Embedding layer, why is it needed?

Hi everyone,

This is not particularly tied to any assignment, but more like a question to improve my understanding.

I understand what embeddings are for: they are the internal representation of words in a smaller dimension for the model. The question is: for the LSTM and for RNN, why do you need an embedding layer before? I also saw they are used as the first layer for the sentiment classification.

What is the intuition behind placing them there? And how will the model use the layer (intuitively speaking) for predictions? I’m puzzled because there is a weight matrix and other training weights involved in the other layers, so I though the information there would be more important.

Thanks in advance

The embedding layer as far as I understand is just a mathematical space representation (vector space) of words and this has been arranged as such so that its easier to process compared to raw words (or someother encoding), there are also other qualities to it as you say.

These representations are feeds to the RNN which is then trained to find weights and biases so it can become able to predict. The embeddings themselves dont have much predictive power.

Is there an intuitive way to explain why it is “easier to process” with the embedding layer?

Let’s say If we had a regular input: e.g. [248, 1028, 1, 44, 0, 0] for a padded input sentence. Which abstraction power will the embedding layer provide to the network once this is fed in?

The advanrages are that they are already processed and optimized to be used further. Even if you use padded inputs you still have to build vector representations in your model.

Hi @Jose_Leal_Domingues

Let me offer you one analogy/intuition to illustrate what the embedding layer is and why it is useful.

As you correctly understand, the embedding layer is “internal representation of words in a smaller dimension for the model”. Here the “representation” is a vector (a list of numbers) and “smaller” means that it is smaller than the whole dictionary or any other very large number.
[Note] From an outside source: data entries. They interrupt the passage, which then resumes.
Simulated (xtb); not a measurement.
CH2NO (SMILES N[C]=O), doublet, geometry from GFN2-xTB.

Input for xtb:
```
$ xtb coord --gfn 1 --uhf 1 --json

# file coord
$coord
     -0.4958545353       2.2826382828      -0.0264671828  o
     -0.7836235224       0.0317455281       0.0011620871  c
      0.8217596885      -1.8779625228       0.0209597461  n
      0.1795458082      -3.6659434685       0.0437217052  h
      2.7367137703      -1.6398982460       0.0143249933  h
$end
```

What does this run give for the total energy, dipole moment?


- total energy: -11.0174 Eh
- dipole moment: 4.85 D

So if you want to “represent” a word that computer could work with, you need to convert it to vector of numbers. For example word “refrigerator” could be assigned a number 1028 by a tokenizer, which (the number 1028) then passed to an embedding layer could produce a vector of numbers like [3.14, 2.5, -0.2, 0.1, 1.2]. Here, the embedding dimension is 5 which means that all the words you could use are reduced to 5 dimensions. For a simplicity sake, we could “imagine/pretend” that the first dimension is “whiteness vs blackness” (+10 meaning very white, -10 meaning very black), second dimension could be “heavyness vs lightness” (10 very heavy, -10 very light), third could be “good vs evil” and so on. The bigger the embedding dimension the more ways you could assign value “x vs y”.

So if you pass a sentence “White refrigerator is evil.” The tokenizer would convert it to numbers [320, 1028, 5, 128, 1] or for example [320, 1028, 5, 128, 1, 0, 0, 0] with padding (shape (8,)).

When you pass this to an embedding layer, what it could return would be:

[[10, 0.01, 2.3, 0.1, 0.1], # White
[3.14, 2.5, -0.2, 0.1, 1.2], # Refrigerator
[0.02, 0.3, 1.3, -0.5, 5], # is
[-1.7, 1.7, -9.2, 0.1, 0.1] # evil
[-0.1, 0.1, -0.2, 0.1, 0.1] # .
[0.01, 0.01, 0.1, 0.1, 0.1] # [pad]
[0.01, 0.01, 0.1, 0.1, 0.1] # [pad]
[0.01, 0.01, 0.1, 0.1, 0.1]] # [pad]

Shape - (8, 5)

So the placement of the embedding layer in front (before passing tensors to RNN, MLP or whatever) is needed because it maps integers to their representations in the embedding space. So for example how an rnn could work with the sequence :

hidden state: [0, 0, 0, 0, 0],
input : [10, 0.01, 2.3, 0.1, 0.1], # White

hidden state: [2, 0, 0.4, 0.1, -2]

Next step:
hidden state: [2, 0, 0.4, 0.1, -2]
input : [3.14, 2.5, -0.2, 0.1, 1.2], # Refrigerator

hidden state [7, 1, -0.3, -0.1, -0.3]


Of course, the “whiteness vs blackness”, “heavyness vs lightness”, “good vs evil” is just for illustration purposes, in reality the embedding layer “tries it’s best” to assign values (for each embedding dimension, for each word), that minimize some loss.